3 Good Reasons to Avoid Arrays in Java Interfaces
source:http://eclipsesource.com/blogs/2014/04/11/3-good-reasons-to-avoid-arrays-in-java-interfaces/
If you still find yourself defining methods like this
public String[] getParameters();
in an interface, you should think again. Arrays are not just old-fashioned,
there are good reasons to avoid exposing them. In this article, I’ll try to
summarize the main drawbacks of using arrays in Java APIs. Let me start with the
perhaps most unexpected one.
Arrays lead to poor performance
You may think that working with arrays is the fastest possible because arrays
are the low-level data structure used in most Collection implementations. How
can using a plain array be slower than using an object that contains an array?
Let’s start with this common idiom that certainly looks familiar to you:
public String[] getNames() {
return namesList.toArray( new String[ namesList.size() ] );
}
This method creates an array from a modifiable collection used to keep the data
internally. It tries to optimize the array creation by providing an array of the
correct size. Interestingly, this “optimization” makes it slower than the
simpler version below (see the green vs. the orange bar in the chart):
public String[] getNames() {
return namesList.toArray( new String[ 0 ] );
}
However, if the method returns a List, creating the defensive copy is yet faster
(the red bar):
public List<String> getNames() {
return new ArrayList( namesList );
}
The difference is that an ArrayList stores its items in an Object[] array and
use the untyped toArray method which is a lot faster (the blue bar) than the
typed one. This is typesafe since the untyped array is wrapped in the generic
type ArrayList<T> that is checked by the compiler.
toArray 3 Good Reasons to Avoid Arrays in Java Interfaces
This chart shows a benchmark with n = 5 on Java 7. However, the picture does not
change much with more items or another VM. The CPU overhead might not seem
drastic, but it adds up. Chances are that consumers of an array have to convert
it into a collection in order to do anything with it, then convert the result
back to an array to feed it into another interface method etc.
Using a simple ArrayList instead of an array improves performance, without
adding much footprint. ArrayList adds a constant overhead of 32 bytes to the
wrapped array. For example, an array with ten objects requires 104 bytes, an
ArrayList 136 bytes.
With Collections, you may even decide to return an unmodifiable version of the
internal list:
public List<String> getNames() {
return Collections.unmodifiableList( namesList );
}
This operation performs in constant time, so it’s much faster than any of the
above (yellow bar). This is not the same as a defensive copy. An unmodifiable
collection will change when your internal data changes. If this happens, clients
can run into a ConcurrentModificationException while iterating over the items.

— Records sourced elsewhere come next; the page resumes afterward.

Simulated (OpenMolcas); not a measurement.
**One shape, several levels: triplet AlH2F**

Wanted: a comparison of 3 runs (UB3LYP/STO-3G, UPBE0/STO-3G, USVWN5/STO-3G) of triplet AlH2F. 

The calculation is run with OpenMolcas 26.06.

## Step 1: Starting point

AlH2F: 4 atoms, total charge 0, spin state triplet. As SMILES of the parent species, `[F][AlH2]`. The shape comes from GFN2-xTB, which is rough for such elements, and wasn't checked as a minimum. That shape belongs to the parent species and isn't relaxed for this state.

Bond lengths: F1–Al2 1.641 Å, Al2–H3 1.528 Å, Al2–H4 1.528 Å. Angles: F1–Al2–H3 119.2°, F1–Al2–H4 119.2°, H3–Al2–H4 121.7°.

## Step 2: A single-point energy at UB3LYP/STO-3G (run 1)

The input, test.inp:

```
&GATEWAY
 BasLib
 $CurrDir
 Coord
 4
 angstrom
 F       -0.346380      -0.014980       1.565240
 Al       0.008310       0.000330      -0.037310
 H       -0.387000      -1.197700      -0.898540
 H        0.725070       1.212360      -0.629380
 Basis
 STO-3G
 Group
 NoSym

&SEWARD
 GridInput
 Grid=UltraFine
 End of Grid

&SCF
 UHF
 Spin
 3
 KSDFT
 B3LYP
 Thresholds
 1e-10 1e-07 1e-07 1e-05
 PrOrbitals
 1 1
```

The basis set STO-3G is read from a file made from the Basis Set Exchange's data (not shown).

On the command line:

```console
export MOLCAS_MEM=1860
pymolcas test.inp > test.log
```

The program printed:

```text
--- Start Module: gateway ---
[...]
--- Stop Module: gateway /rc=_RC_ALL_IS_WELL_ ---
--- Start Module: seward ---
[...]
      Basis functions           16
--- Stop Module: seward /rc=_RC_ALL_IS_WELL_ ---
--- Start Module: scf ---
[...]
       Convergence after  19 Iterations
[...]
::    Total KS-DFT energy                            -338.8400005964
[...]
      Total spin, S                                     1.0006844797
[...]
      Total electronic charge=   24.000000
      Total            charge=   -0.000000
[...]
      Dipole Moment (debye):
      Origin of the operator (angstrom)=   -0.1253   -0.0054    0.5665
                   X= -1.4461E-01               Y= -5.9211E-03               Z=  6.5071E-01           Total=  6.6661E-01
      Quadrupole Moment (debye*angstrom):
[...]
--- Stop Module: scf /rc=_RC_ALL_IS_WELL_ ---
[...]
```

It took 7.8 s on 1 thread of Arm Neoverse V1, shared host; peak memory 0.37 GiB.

It can be considered bad design that an interface provides methods that throw an
UnsupportedOperationException at runtime. However, at least for internal use,
this method can be a high-performance alternative to a defensive copy –
something that is not possible with arrays.
Arrays define a structure, not an interface
Java is an object oriented language. The central idea of object orientation is
that objects provide a set of methods to access and manipulate their data fields
instead of manipulating the data fields directly. These methods make up an
interface that explains what you can do with the object.
Because Java has been designed for performance, primitive types and arrays have
been mixed into the type system. Objects use arrays internally to store data
efficiently. However, even though arrays represent a modifiable collection of
elements, they do not provide any methods to access and manipulate these
elements. In fact, there’s not much you can do with an array except accessing
and replacing its elements directly. Arrays don’t even implement toString and
equals in a meaningful way, while collections do:
String[] array = { "foo", "bar" };
List<String> list = Arrays.asList( array );
System.out.println( list );
// -> [foo, bar]
System.out.println( array );
// -> [Ljava.lang.String;@6f548414
list.equals( Arrays.asList( "foo", "bar" ) )
// -> true
array.equals( new String[] { "foo", "bar" } )
// -> false
In contrast to arrays, the Collection API provides many useful methods to access
the elements. Users can check for contained elements, extract sub lists or
compute intersections. Collections can add certain features to the data layer,
such as thread-safety, while keeping the implementation internal.
By using an array, you define where the data is stored in memory. By using a
Collection, you define what users can do with the data.
Arrays are not typesafe
If you rely on complier-checked type safety, be careful with object arrays. The
following code crashes at runtime, but the compiler cannot find the problem:
Number[] numbers = new Integer[10];
numbers[0] = Long.valueOf( 0 ); // throws ArrayStoreException
The reason is that arrays are “covariant”, i.e. if T is a subtype of S, then T[]
is a subtype of S[]. Joshua Bloch covers all the theory in his great book
Effective Java, a must-read for every Java developer.
Because of this behavior, interfaces that expose typed arrays may allow for
implementations that return a subtype of the declared array type, leading to
weird runtime exceptions.
Bloch also explains that arrays are incompatible with generic types. Since
arrays enforce their type information at runtime, while generics are checked at
compile time, generic types cannot be put into arrays.
Generally speaking, arrays and generics don’t mix well. If you find yourself
mixing them and getting compile-time errors or warnings, your first impulse
should be to replace the arrays with lists.
- Joshua Bloch, Effective Java (2nd ed.), Item 29
Summary
Arrays are a low-level language construct. They should be used in
implementations but they should not be exposed to other classes. Using arrays in
interface methods counters object orientation, it leads to inconvenient API, and
it may weaken type safety and performance.